The Australian Fisheries Management Authority (AFMA) has implemented dolphin mitigation strategies in the Small Pelagic Fishery (SPF) and the Gillnet Hook and Trap sector (GHAT) of the Southern and Eastern Scalefish and Shark Fishery (SESSF). The one month public comment period opened on 15 March 2017 and closed on 12 April 2017. The submissions raised by the public included the following key issues:
- The strategies, where possible, should be made consistent.
- The proposed interaction rate and caps do not provide enough protection to dolphins and do not consider cumulative impacts.
- The proposed interaction rate and caps are too complex and only a rate should be used.
- The management responses, for when interactions do occur, should be stronger.
- More research is needed on dolphin population and abundance estimates.
AFMA has considered all submissions and the strategies have addressed the comments consistent with AFMA pursuing minimising interactions with protected species and the Commonwealth commercial fishing industry taking all reasonable steps to avoid interactions with protected species. Key changes include:
- Where possible, the strategies have been made more consistent, but differences do exist with arrangements tailored to suit the specific circumstances in the two fisheries.
- In addition to the number of interactions, the strategies have also incorporated management responses in relation to the frequency of interactions because this is more indicative of an operator using poor mitigation methods.

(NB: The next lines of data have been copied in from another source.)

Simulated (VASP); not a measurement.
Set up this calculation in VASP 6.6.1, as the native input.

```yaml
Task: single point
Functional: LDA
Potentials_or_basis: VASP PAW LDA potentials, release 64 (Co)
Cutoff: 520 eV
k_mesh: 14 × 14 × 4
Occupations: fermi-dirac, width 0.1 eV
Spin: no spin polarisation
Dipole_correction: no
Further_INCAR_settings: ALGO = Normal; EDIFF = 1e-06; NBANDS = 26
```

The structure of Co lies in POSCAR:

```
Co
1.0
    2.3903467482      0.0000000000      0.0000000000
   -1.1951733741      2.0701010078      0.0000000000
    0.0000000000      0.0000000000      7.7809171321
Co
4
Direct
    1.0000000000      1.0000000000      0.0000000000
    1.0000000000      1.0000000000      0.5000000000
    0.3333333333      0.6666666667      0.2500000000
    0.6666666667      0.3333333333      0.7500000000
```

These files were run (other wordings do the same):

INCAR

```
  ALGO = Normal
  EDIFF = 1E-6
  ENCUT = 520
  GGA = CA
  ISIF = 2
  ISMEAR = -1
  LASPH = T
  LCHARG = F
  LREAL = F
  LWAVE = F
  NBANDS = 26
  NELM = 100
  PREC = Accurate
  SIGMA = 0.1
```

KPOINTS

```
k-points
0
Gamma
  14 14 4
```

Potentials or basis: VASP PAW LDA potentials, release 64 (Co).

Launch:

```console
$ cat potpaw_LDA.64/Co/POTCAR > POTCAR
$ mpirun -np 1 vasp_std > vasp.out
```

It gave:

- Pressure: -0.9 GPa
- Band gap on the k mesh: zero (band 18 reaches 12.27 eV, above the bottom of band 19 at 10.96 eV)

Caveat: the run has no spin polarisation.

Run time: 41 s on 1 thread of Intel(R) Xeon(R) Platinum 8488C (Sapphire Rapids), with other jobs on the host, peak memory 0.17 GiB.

- Management responses are included that ensure an output based approach, consistent with best-practice fisheries management, where operators are individually responsible for their fishing practices. The individual responsibility approach provides incentives for individual operators to minimise dolphin interactions and implement and develop mitigation measures best suited to their circumstances and location.
- The strategies have been amended to clarify they will be reviewed every 12 months, with input from the Commonwealth Marine Mammal Working Group, to take into account any new information on dolphin populations, on-the-water experience and cumulative mortality rates.